A similar lens with a focal length of 40mm and an f-stop of 1.4 is removed from the G85 body and placed on the top of the desk. The 25mm takes it's place on the front of the camera. 

The photographer checks pocket and then pulls out a battery for a Sony camera. He puts the battery in the second drawer from the bottom in the Craftsman cabinet and pulls out, from the same drawer, two blocky looking Panasonic batteries. He exchanges one of the batteries with the battery currently occupying the G85. He places the used battery from the camera on a small charger. He sticks the other battery in the left pocket of his short pants. He pauses to check and make sure an SD card is loaded in the camera. It is. 

He finds his keys and his sunglasses on the desktop and exits the studio. We cut to the photographer opening the front door of a house positioned just across a walkway from the studio. He pauses at the door and calls out to someone not seen by the audience, "Hey, Belin! I'm going to head downtown and go for a walk. I'll be back in a couple hours. By the way, I have a lunch with Paul at 12:45. See you guys soon."

He heads to his thrifty car, gets in and puts the camera on the passenger seat. Then he remembers that time he had to stop suddenly and the camera was launched, hard, into the dashboard and subsequently fell to the floor. He decides to cut out the middle steps and put the camera in the footwell of the passenger's side. 

Ten minutes later he is parked in a tree-lined lot near Zach Theatre, using his parking hangtag to skirt having to pay for metered parking. He leaves a small gap at the top of each window to prevent the car mimicking an oven on his return. 

The camera is set to expose manually. The ISO is set to 200. The aperture is set to f5.6. The shutter will be the wild card. During the course of his walk the photographer adjusts the shutter speed for optimum exposures. The camera offers focus peaking, and it is nicely accurate, but every once in a while the photographer uses the magnification feature to verify that the focus is accurately set. Over the course of the walk he comes to trust the focus peaking. 

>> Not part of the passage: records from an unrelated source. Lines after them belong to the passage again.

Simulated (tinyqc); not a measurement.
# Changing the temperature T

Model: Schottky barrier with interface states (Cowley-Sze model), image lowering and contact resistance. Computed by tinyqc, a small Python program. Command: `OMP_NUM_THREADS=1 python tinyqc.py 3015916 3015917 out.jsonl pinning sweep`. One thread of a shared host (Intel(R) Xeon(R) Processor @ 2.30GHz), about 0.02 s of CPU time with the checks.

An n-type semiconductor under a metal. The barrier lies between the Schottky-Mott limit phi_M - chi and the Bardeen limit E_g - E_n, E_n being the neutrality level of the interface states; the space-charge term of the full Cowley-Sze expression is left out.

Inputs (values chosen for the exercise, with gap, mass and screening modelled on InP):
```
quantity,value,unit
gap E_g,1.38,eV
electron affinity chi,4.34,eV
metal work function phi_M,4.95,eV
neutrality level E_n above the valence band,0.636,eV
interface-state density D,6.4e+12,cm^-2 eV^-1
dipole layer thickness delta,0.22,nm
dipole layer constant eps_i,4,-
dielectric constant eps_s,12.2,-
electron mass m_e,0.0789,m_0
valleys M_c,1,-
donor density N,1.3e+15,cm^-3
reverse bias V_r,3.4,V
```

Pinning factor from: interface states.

His first series of shots are self-portraits in the window of an empty restaurant that at one time housed one of his favorite restaurants; Garridos. It now awaits a new tenant and the photographer seems to remember that it will be a popular Mexican restaurant called Pulvo's. He rationalizes that the self portrait will visually introduce the camera and lens to anyone who might later read his musings on a blog. 

The photographer is of two minds about his morning adventure. He would love to find many interesting and beautiful people to photograph. He would love to get in a brisk walk as cross-training for the energetic two miles he swam earlier in the morning. He realizes that every day involves luck and chance. 

The 25mm has the same basic angle of view as a 50mm lens on one of his full frame cameras. The view through the finder is familiar and the focal length is easy for him to compose with. There are few people walking through the city on this particular morning. He decides to make photographs of interesting (to him) new buildings while he hunts for more interesting subjects. 

At the far end of his "out and back" walk he detours through the convention center to see what sort of event is being held there. From there he heads into the Hilton where he intends to get coffee at the Starbuck outlet on the northwest corner of the hotel. He is distracted by activity that seems to be flowing toward the ballrooms and conferences on the second floor. He rides up the escalator to find about 200 people milling around on a break from some "informative" session. Most are dressed as informally as the photographer. He mixes with the crowd and helps himself to a cup of coffee from one of the tables that runs down the middle of the wide hallway. He chats with a forensic software specialist for a bit before heading back downstairs and out of the hotel with his cup of coffee in hand. Thank goodness there is nearly always an option during breaks to have coffee in either a ceramic mug or a to-go cup. 

The walk remains visually non-eventful and the photographer trudges back to his car and heads home. A day later he brings up the images from his walk into Lightroom and goes through his take, one image at a time. He thinks some of the people who read his blog might be interested to see how effective such an old lens is on such a new camera. That readers might be surprised to see how sharp and modern the images that lens creates can be. 

He chooses nine images to show and then sits down at the same computer to write a blog. He is feeling playful and so writes it all in the third person. Almost like a movie script. When he finishes he worries that no one will find what he's written to be the least bit interesting or amusing. He becomes depressed and vows never to blog again. But he knows that blogging is addictive and he enjoys the process even if he gets very little feedback from a diverse group of readers, most of whom he has never met in person. 

He hopes that someone, somewhere will take the time to comment on the script or the images in the comments just below the actual blog. It would make him feel as though he is not tossing words out into a black hole of futile nothingness. He wonders if it would be better for his ego to just write endless "reviews" about Canon and Nikon cameras, interspersed with lofty sounding articles playing one maker against another. People always seem to visit his blog for that and they often leave emotion laden comments as well.

Then he decides that would be petty and a waste of time. He would't want to sully his impeccable reputation for this, the 3300th blog post he's written for his site. He finishes typing and goes off to watch an episode of "The Big Bang Theory" on the television in his living room.